986

Case No. 15,617.

UNITED STATES v. LLOYD.

[4 Cranch, C. C. 468.]1

Circuit Court, District of Columbia.

Oct. 18, 1834.

ASSAULT AND BATTERY—UPON SLAVE.

1. A simple assault and battery on a slave is not an indictable offence. A simple assault upon a slave, even with intent to murder him, is not an offence at common law.

2. There must be a battery, as well as an assault with an intent to kill, to bring the case within the penitentiary act [4 Stat. 448]. The court refused to quash the indictment without prejudice to a motion in arrest of judgment.

[This was an indictment against Henry Lloyd.]

Assault and battery. The first count was for a simple assault and battery upon a slave. The second count was for assault (not assault and battery) with intent to kill and murder, a negro slave, Harry.

Mr. Brent, in arguing to the jury, contended that the second count is not a good count under the penitentiary act, which requires that there should be a battery as well as an assault with an intent to kill.

Mr. Key, contra, that it is a good count at common law.

Verdict, guilty on both counts, and amerced by the jury $20 on the first count.

THE COURT (nem. con.) was of opinion, that a simple assault and battery on a slave, is not an indictable offence; that a simple assault upon a slave, even with an intent to murder him, is not an offence at law; that 987the second count was had under the penitentiary act, because it did not charge a battery.
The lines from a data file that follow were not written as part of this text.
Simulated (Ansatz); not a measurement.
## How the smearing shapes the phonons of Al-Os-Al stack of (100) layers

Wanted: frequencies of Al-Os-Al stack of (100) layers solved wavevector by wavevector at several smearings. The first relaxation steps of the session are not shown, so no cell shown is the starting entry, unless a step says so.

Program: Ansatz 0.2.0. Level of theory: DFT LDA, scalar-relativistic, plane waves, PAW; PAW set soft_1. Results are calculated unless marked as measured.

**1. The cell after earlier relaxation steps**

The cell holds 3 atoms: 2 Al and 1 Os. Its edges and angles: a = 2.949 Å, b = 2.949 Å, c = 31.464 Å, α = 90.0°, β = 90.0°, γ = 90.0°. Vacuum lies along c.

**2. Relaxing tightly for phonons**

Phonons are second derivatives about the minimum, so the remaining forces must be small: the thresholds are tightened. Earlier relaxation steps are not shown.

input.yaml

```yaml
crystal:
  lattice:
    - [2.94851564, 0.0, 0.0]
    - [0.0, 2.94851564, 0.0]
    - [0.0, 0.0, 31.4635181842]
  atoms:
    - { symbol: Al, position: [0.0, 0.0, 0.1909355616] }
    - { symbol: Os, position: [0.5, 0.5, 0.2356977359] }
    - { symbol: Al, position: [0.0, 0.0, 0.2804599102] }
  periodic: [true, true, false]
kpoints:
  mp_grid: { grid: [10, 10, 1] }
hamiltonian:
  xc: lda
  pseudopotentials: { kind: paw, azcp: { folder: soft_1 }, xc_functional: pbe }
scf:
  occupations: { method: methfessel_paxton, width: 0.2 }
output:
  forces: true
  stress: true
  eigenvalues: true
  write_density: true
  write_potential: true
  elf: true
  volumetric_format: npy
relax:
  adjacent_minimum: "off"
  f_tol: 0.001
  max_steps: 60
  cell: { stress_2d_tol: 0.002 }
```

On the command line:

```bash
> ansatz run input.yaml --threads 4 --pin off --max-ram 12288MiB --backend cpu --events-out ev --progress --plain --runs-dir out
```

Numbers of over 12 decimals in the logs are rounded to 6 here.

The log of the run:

CRANCH, Chief Judge, doubted of this, because the murder of a slave is a felony, and an assault with intent, to commit a felony is a misdemeanor, at common law.

October 18, 1834. A new indictment was this day found by the grand jury against the defendant. The first count was for publicly and cruelly beating Harry, a slave. Second count for assault and battery with intent to murder the slave, Harry.

Mr. Brent, for the defendant, moved to quash the indictment, because, he contended, it was not an offence to assault and beat a slave, even with intent to murder him.

THE COURT (nem. con.) refused to quash the indictment, without prejudice to a motion in arrest of judgment, if the verdict should be against the defendant.